Merge pull request #856 from Jackwaterveg/fix_bug

Fix bugs of space id in score.cpp and unuse detokenize

Merge pull request #856 from Jackwaterveg/fix_bug
Fix bugs of space id in score.cpp and unuse detokenize
156a8402 · Hui Zhang · GitHub · 55225852 · 08281eca · 156a8402
3 changed file
--- a/deepspeech/decoders/swig/scorer.cpp
+++ b/deepspeech/decoders/swig/scorer.cpp
@@ -26,6 +26,7 @@
 #include "decoder_utils.h"

 using namespace lm::ngram;
+const std::string kSPACE = "<space>";

 Scorer::Scorer(double alpha,
               double beta,
@@ -165,7 +166,7 @@ void Scorer::set_char_map(const std::vector<std::string>& char_list) {

    // Set the char map for the FST for spelling correction
    for (size_t i = 0; i < char_list_.size(); i++) {
-        if (char_list_[i] == " ") {
+        if (char_list_[i] == kSPACE) {
            SPACE_ID_ = i;
        }
        // The initial state of FST is state 0, hence the index of chars in

--- a/deepspeech/exps/deepspeech2/model.py
+++ b/deepspeech/exps/deepspeech2/model.py
@@ -27,6 +27,7 @@ from paddle import inference
 from paddle.io import DataLoader
 from yacs.config import CfgNode

+from deepspeech.frontend.featurizer.text_featurizer import TextFeaturizer
 from deepspeech.io.collator import SpeechCollator
 from deepspeech.io.dataset import ManifestDataset
 from deepspeech.io.sampler import SortagradBatchSampler
@@ -271,6 +272,8 @@ class DeepSpeech2Tester(DeepSpeech2Trainer):

    def __init__(self, config, args):
        super().__init__(config, args)
+        self._text_featurizer = TextFeaturizer(
+            unit_type=config.collator.unit_type, vocab_filepath=None)
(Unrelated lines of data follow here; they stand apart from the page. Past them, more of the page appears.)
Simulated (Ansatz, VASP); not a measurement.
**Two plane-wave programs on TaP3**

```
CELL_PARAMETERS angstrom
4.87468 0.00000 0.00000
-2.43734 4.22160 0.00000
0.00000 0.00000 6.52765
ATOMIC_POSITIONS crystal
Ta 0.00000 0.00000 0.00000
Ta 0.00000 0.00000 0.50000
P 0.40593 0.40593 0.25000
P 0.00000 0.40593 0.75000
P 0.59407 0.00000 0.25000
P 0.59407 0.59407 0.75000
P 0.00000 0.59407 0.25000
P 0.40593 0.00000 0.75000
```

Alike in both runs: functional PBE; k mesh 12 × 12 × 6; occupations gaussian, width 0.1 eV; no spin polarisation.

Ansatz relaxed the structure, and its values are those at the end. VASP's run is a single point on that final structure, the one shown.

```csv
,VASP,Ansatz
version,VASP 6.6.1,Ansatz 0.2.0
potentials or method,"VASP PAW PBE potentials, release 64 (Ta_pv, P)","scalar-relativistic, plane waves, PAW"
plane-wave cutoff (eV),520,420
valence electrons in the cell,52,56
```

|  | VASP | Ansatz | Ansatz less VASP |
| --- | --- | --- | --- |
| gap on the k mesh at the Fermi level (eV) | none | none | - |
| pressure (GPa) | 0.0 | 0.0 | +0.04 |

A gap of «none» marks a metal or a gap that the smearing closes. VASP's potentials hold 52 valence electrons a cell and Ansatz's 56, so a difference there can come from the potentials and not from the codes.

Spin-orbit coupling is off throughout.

    def ordid2token(self, texts, texts_len):
        """ ord() id to chr() chr """
@@ -299,6 +302,7 @@ class DeepSpeech2Tester(DeepSpeech2Trainer):

        result_transcripts = self.compute_result_transcripts(audio, audio_len,
                                                             vocab_list, cfg)
+
        for utt, target, result in zip(utts, target_transcripts,
                                       result_transcripts):
            errors, len_ref = errors_func(target, result)
@@ -335,6 +339,12 @@ class DeepSpeech2Tester(DeepSpeech2Trainer):
            cutoff_prob=cfg.cutoff_prob,
            cutoff_top_n=cfg.cutoff_top_n,
            num_processes=cfg.num_proc_bsearch)
+        #replace the <space> with ' '
+        result_transcripts = [
+            self._text_featurizer.detokenize(sentence)
+            for sentence in result_transcripts
+        ]
+
        self.autolog.times.stamp()
        self.autolog.times.stamp()
        self.autolog.times.end()
@@ -455,6 +465,11 @@ class DeepSpeech2ExportTester(DeepSpeech2Tester):
            output_probs, output_lens, vocab_list, cfg.decoding_method,
            cfg.lang_model_path, cfg.alpha, cfg.beta, cfg.beam_size,
            cfg.cutoff_prob, cfg.cutoff_top_n, cfg.num_proc_bsearch)
+        #replace the <space> with ' '
+        result_transcripts = [
+            self._text_featurizer.detokenize(sentence)
+            for sentence in result_transcripts
+        ]

        return result_transcripts


--- a/deepspeech/frontend/featurizer/text_featurizer.py
+++ b/deepspeech/frontend/featurizer/text_featurizer.py
@@ -118,8 +118,10 @@ class TextFeaturizer():
        """
        text = text.strip()
        if replace_space:
-            text = text.replace(" ", SPACE)
-        return list(text)
+            text_list = [SPACE if item == " " else item for item in list(text)]
+        else:
+            text_list = list(text)
+        return text_list

    def char_detokenize(self, tokens):
        """Character detokenizer.